Monday, March 20, 2017

A Question of Resource Allocation

Of the resources consumed in data mining projects, the most precious (read: "expensive") is time, especially the time of the human analyst. Hence, a significant question for the analyst is how best to allocate his or her time.

Long and continuing experience indicates clearly that the most productive use of time in such work is that dedicated to data preparation. I apologize if this seems like an old topic to the reader, but it is an important lesson which seems to be forgotten annually, as each new technical development presents itself. A surprising number of authors- particularly the on-line variety- come to the conclusion that "the latest thing"* will spare us from needing to prepare and enhance the data.
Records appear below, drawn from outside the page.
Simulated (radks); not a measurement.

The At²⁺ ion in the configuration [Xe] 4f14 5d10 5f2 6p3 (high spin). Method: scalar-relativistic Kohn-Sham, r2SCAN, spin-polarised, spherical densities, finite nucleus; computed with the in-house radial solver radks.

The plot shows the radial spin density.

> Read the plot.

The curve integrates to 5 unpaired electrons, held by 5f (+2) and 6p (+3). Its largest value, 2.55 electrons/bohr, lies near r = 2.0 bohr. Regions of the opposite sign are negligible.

I offer, as yet another data point in favor of this perspective a recent conversation I had with a colleague. He and a small team conducted parallel modeling efforts for a shared client. Using the same base data, they constructed separate predictive models. His model and theirs achieved similar test performance. The team used a random forest, while he used logistic regression, one of the simplest modeling techniques. The team was perplexed at the similarity in model performance. My associate asked them how they had handled missing values. They responded that they filled them in. He asked exactly how they had filled the missing values. The response was that they set them all to zeros (!). By not taking the time and effort to comprehensively address this issue, they had forced their model to do the significant extra work of filling in these gaps itself. Consider that some fraction of their data budget was spent on fixing this mistake, rather than being used to create a better model. Note, too, that it is far easier (less code, less input variables to monitor, less to go wrong) to deploy a modestly-sized logistic regression than any random forest.

Given this context, it is curious to note that so much of what is published (again, especially on-line; think of titles such as: "The 10 Learning Algorithms Every Data Scientist Must Know") and so many job listings emphasize- almost to the point of exclusivity- learning algorithms, as opposed to practical questions of data sampling, data preparation and enhancement, variable reduction, solving the business problem (instead of the technical one) or ability to deploy the final product.


* For "the latest thing", you may fill in, variously, neural networks, decision trees, SVM, random forests, GPUs, deep learning or whatever comes out as next year's "next big thing".